To: Melvin F.
From: Geoffrey Klempner
Subject: Zombies in philosophy and Wittgenstein's Blue Book
Date: 18 January 2008 12:46
Thank you for your email of 8 January, with your first essay for the Philosophy of Mind program, in response to the question, 'What is the philosophical significance of the idea of a zombie?' and your notes on Wittgenstein's 'Blue Book' in lieu of comments on unit 3.
Idea of a zombie
As you point out, there is a problem here about the question of onus: is the onus on the zombie supporter to prove the logical possibility of a zombie, or is the onus on the zombie detractor to prove its logical impossibility?
Let's take your invisible pink elephants. If someone believes that pink elephants exist then the onus is clearly on them to establish their existence. On the other hand if they merely believe that invisible pink elephants are logically possible, where does the onus lie?
Surely in this case, with the detractor. If I say, 'There is an invisible pink elephant on the streets of Sheffield,' this statement, although neither verifiable nor falsifiable is made up of words which have a meaning. Some things are invisible, some things are pink and some things are elephants. The only difficulty is how something can be pink and invisible at the same time. But we can stipulate an answer. E.g. 'pink on occasions when the elephant becomes visible.' No contradiction there.

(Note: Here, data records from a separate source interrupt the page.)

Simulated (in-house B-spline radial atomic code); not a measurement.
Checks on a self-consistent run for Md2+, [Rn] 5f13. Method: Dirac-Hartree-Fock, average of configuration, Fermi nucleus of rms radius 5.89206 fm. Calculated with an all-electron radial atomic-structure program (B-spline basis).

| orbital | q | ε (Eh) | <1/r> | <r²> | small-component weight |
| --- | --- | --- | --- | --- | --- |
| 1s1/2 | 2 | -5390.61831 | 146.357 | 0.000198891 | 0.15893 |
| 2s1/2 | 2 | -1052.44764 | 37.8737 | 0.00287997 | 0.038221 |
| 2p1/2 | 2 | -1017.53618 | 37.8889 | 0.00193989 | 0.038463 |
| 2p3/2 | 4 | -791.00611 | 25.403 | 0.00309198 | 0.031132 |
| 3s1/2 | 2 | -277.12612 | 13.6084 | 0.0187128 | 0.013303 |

On the other hand, 'There is a philosopher in Sheffield who writes emails to his students, but who does not have any thoughts or experiences,' is prima facie self-contradictory. To 'write' or to 'philosophise' implies thought of some kind. So according to this the onus is on the zombie supporter to establish logical possibility.
What turns the debate is the idea of qualia. The zombie supporter claims that the words 'think' and 'experience' have two meanings, a behavioural (3rd person) meaning and a 1st person meaning accessible only to the subject. Hence the idea of a subject who behaves normally but for whom there is 'darkness inside'.
If you say, 'There might be something non-physical which ultimately explains consciousness' this isn't a possible defence for the zombie supporter, so long as the 'non-physical something' is conceived merely as an entity which escapes the net of physical law. Maybe there are such entities, and maybe that is what makes me conscious. But now I can perform exactly the same thought experiment as before. I can imagine someone like me physically and 'non-physically' for whom there is darkness inside. Why is that not logically possible?
One other point I wanted to make is that there is some unclarity about the claim that physical facts 'explain' consciousness.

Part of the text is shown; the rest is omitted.